Allbirds cuts staff as it flags higher losses

(Source: Allbirds / Facebook)

Allbirds’ ambitious expansion plan is facing significant challenges, leading the New Zealand-founded, US-listed sustainable footwear brand to start streamlining its business model to cut losses.

Despite reporting a 15.1 per cent increase in net revenue for the second quarter, the company has axed 23 employees and is implementing a company-wide cost-cutting plan as it aims to reduce widening losses. Sales reached US$78.2 million in the quarter, but the company reported a loss of $29.4 million for the period. 

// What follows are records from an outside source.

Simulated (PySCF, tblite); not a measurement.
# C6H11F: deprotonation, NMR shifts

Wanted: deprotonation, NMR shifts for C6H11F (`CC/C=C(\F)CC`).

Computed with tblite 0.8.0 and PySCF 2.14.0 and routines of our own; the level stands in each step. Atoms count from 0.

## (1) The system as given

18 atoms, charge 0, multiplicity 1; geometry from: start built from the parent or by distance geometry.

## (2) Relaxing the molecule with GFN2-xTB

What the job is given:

Allbirds said it expects its planned cuts to achieve annual savings of up to $15 million next year, including a reduced payroll, lower supply-chain overheads and reduced office space requirements as it shifts to a hybrid work-from-home model. These changes will incur a likely one-off cost of between $18 million and $24 million.

Disturbingly, Allbirds’ gross margin has plunged from 56.1 per cent to 36.1 per cent, but the company explains this in part as the result of a write-down of $11.6 million for “end-of-life inventory”. 

Meanwhile, co-founder and co-CEO Tim Brown said while the company is focusing on its core footwear offer, it is also looking at apparel opportunities, in response to customer demand. 

“Apparel accounts for about 10 per cent of current sales and we don’t see that materially changing,” he said. “The innovation and product focus remains vastly on footwear. We’ve got some really exciting sort of stuff coming with the new material platform in the next short period of time, a new lifestyle franchise that we’re really, really excited about. 

“But apparel has got a really important role to play. We know that consumers want from us socks, underwear, classic T-shirts, all articulations of our supernatural comfort.”

A ‘pause for breath’

At least one analyst has expressed concerns about Allbirds’ performance. Neil Saunders, MD at GlobalData, said that Allbirds’ growth rate of 15.1 per cent represented “a pause for breath” after a long stretch of strong revenue growth. 

“This is certainly market-beating, but it is also well below the young firm’s average run rate over the past year,” he said.

Allbirds’ slowdown was driven by the company’s international business (defined as outside the US) with lockdowns in China and falling consumer confidence in Europe significant factors, along with the strengthening US dollar. 

“While the international business is not delivering as it should, the US business is in a stronger place,” said Saunders. “Here revenue increased by a more solid 21 per cent – although this is also now trending well below the growth of prior quarters.

“This slowdown is somewhat disappointing given the efforts Allbirds has put into increasing the visibility of the brand alongside its robust launch of new products. The new retail stores seem to be doing an excellent job of generating interest and taking revenue; indeed, they were the primary driver of sales growth during the quarter,” he said.

“Online sales growth has slowed, and we put this down to a more cautious, less impulse-driven consumer as well as to the difficulties of new online customer acquisition in a very crowded marketplace.”

Following the release of its quarterly results, Allbirds downgraded its full-year outlook from $335 million to $345 million to between $305 million and $315 million. The gross profit outlook has also been reduced – from between $170 million and $177.5 million to between $150 million and $157.5 million, with an adjusted EBITDA loss of $42.5 million to $37.5 million projected for the full year. 

Saunders described the downgrade as “worrying” saying it shows that Allbirds is “a lot less optimistic about its prospects due to the deteriorating external environment”.

Despite the brand’s current challenges, he remains impressed by Allbirds’ products and its marketing. “It has a clear positioning – although, with more firms focused on sustainability, it needs to work increasingly hard to keep itself ahead of the pack. 

“However, it is also clear that with external conditions becoming less favourable, Allbirds needs to look at how it can shift its business model to maximise sales and minimise costs. Some layoffs have already been made, but we suspect more action is needed on the sales front to both keep investors satisfied and the bottom line from plunging any further into the red.”